Harlem, October 1935. The scene opens on Rose McClendon as Lady Macbeth, rehearsing the “screw your courage to the sticking place” scene from “The Scottish Play.” She asks 20-year-old wunderkind Orson Welles to direct their Negro Theatre Unit production. He turns them down—until he gets the idea to set it in 19th century Haiti and call it “Voodoo Macbeth.”
This fascinating docudrama from the USC School of Cinematic Arts is no classroom exercise but a polished film. It has eight writers and 10 directors credited, yet it’s a seamless whole. The actors have terrific chemistry, with Inger Tudor a standout as Rose. The only real flaw is that Jewell Wilson Bridges bears no resemblance to young Welles, but he conveys the director’s youthful energy and intensity.
At heart, “Voodoo” is about a group of young actors taking extraordinary risks, and succeeding against all odds—including a congressman who cuts off their funding and denounces the play as “witchy mumbo-jumbo.” Actual footage of the original production is included in the disc (available on Blu-ray from www.lightyear.com).
The film is far more compelling than Branden Jacobs-Jenkins’ edgy, offbeat play “Appropriate,” running at South Coast Repertory in Costa Mesa (www.scr.org, through Feb. 26), in rotating repertory with Lillian Hellman’s “The Little Foxes.” Jacobs-Jenkins’ play, about a family with skeletons in the closet, does take substantial risks itself, though they don’t always pay off.

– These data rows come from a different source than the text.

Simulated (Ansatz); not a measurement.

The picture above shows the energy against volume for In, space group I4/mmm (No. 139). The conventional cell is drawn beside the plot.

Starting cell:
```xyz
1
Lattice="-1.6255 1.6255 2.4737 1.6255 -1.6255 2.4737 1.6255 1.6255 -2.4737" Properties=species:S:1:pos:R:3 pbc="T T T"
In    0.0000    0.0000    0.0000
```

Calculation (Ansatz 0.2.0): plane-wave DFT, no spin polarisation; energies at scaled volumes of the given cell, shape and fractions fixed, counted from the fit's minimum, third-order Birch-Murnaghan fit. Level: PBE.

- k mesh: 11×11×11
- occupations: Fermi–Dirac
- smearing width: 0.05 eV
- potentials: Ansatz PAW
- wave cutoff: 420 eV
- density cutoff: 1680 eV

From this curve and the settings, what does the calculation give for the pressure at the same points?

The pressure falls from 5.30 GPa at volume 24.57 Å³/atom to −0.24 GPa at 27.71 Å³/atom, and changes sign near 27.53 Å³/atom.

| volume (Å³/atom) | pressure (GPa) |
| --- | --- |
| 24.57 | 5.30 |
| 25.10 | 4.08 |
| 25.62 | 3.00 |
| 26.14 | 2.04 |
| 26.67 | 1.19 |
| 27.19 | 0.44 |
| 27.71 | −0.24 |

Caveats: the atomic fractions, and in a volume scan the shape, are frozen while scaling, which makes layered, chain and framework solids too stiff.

Racism raises its ugly head in both the play and the film, in the latter when Welles blacks up to play MacBeth in one scene. “Appropriate” goes more for shock value, especially in one particularly outrageous moment which drew laughs the night I attended.
Sure to create controversy, there seems to be little debate about one element of the play— its outstanding scenic design, a crumbling Southern mansion, created by Lawrence Moten III. The play, directed by Delicia Turner Sonnenberg, alternates performances with “Foxes,” with overlapping casts and the same set.